Peggy Lee died in 2002 at the age of 81. There’s a fabulous website devoted to her career, and I strongly recommend to you its essays on “Fever” and “Is That All There Is?”
If you haven’t voted for which podcast episode you’d like me to post tomorrow, here’s your last chance.
I’m sure I’m in the minority, but “Is That All There Is?” is one of the two biggest tune-out songs of 1969 (the other being Roy Clark’s “Yesterday When I Was Young”). It might have been that I was 13 and middle-age ennui was lost on me—except I’ve heard them over the years and still never warmed up to either.
No disrespect to Peggy—loved “Fever”, “Why Don’t You Do Right” and especially “Black Coffee”—or Roy, who was a remarkable musician.
I was sixteen when “Is That All There Is” hit, and I got it. So much so, I guess, that I really don’t want to hear the record ever again. But I’ll keep on dancing. (Was there ever a greater season for Top 40 than that autumn? Don’t answer that.)
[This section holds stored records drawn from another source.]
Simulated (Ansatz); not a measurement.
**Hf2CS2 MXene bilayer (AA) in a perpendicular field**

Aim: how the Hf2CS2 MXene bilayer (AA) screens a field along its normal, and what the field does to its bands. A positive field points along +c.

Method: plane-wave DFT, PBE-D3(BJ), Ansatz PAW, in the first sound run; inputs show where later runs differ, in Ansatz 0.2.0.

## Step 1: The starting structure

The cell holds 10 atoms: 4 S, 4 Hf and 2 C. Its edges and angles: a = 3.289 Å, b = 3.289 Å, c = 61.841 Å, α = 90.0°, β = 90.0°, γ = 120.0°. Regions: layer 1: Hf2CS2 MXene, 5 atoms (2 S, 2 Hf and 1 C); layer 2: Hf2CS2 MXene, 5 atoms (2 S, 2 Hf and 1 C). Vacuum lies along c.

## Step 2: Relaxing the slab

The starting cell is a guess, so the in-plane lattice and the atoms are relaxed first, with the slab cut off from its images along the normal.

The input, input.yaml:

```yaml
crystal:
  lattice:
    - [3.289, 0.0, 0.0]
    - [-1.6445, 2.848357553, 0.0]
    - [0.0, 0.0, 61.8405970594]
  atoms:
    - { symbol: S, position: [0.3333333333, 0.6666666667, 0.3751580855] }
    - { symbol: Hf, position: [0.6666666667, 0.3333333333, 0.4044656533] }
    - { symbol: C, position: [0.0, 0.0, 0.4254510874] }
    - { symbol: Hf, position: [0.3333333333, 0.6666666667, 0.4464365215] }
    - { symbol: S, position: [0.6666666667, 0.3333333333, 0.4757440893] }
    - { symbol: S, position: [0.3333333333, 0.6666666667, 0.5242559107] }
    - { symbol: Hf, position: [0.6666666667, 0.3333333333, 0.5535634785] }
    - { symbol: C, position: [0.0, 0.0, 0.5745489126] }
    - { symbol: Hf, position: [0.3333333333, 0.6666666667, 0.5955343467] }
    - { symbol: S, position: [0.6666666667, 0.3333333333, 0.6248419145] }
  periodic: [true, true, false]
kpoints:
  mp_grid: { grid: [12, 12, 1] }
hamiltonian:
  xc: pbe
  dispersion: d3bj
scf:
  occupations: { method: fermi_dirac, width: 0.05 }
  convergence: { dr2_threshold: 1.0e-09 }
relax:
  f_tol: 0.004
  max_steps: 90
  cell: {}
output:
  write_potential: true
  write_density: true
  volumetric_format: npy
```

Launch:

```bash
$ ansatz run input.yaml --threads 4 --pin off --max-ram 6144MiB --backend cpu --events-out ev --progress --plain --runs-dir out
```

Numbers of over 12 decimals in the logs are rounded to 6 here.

For such a big song, “Is That All There Is?” never gets played on oldies stations. I wouldn’t have even known it was a hit unless I read it somewhere. I think I first heard it in ’89 or ’90. when I was in my early twenties. I bought a reissue 45 of “Fever,” and “ITATI” happened to be on the other side. I played it once just to hear it. I never spun that side of the 45 ever again.
My guess is it doesn’t fit with the usual oldies format. The song was already a bit of an outlier in 1969.
Incidentally, Martin Scorsese used “Is That All There Is?” effectively in After Hours which is one of his more atypical films.
“Mad Men” had it in a scene where it worked well, too.
JP: I think it’s partly that it doesn’t fit, but also that it really wasn’t as big as number 11 suggests. It helps to remember that Billboard’s chart numbers at the time were based largely on wholesale sales (despite the verbiage at the bottom of the chart).
“Is That All There Is” has a chart trajectory very much like a novelty record. Debuts on the Hot 100 at number 76, then goes 50, 33,17, 14, 13, 11, 14, 23, 28 and gone. All the way off the Hot 100.
And I’m betting that five week plateau in the teens would have been a lot shorter if there’s been hotter records, but this was a pretty weak chart:
1. Wedding Bell Blues-Fifth Dimension
2. Suspicious Minds-Elvis Presley
3. Come Together-Beatles
4. I Can’t Get Next To You-Temptations
5. Baby It’s You-Smith
6. Sugar, Sugar-Archies
7. Hot Fun In The Summertime-Sly and the Family Stone
8. And When I Die-Blood, Sweat and Tears
9. Something-Beatles
10. Smile A Little Smile For Me-Flying Machine.
“Suspicious Minds” “Sugar, Sugar” and “Hot Fun” were all on their way down. “Come Together” and “Something” were two sides of the same 45.
And look at what Peggy just managed to beat out on that best week:
12. Tracy-Cuff Links (down from #9 the week before)
13. Little Woman-Bobby Sherman (down from #7 the week before)
14. Jean-Oliver (down from #8 the week before)
15. Going In Circles-Friends of Distinction (up one from the week before)
16. You’ve Lost That Lovin’ Feeling-Dionne Warwick (up two)
And the album peaked at #55, which means on its best week, there were 54 albums that sold better.
Mike Hagerty: I actually like most of the songs listed! Couldn’t call it a weak lineup. The only other song I could see the Peggy Lee cut being compatible with would be “Jean” (not a favorite of mine).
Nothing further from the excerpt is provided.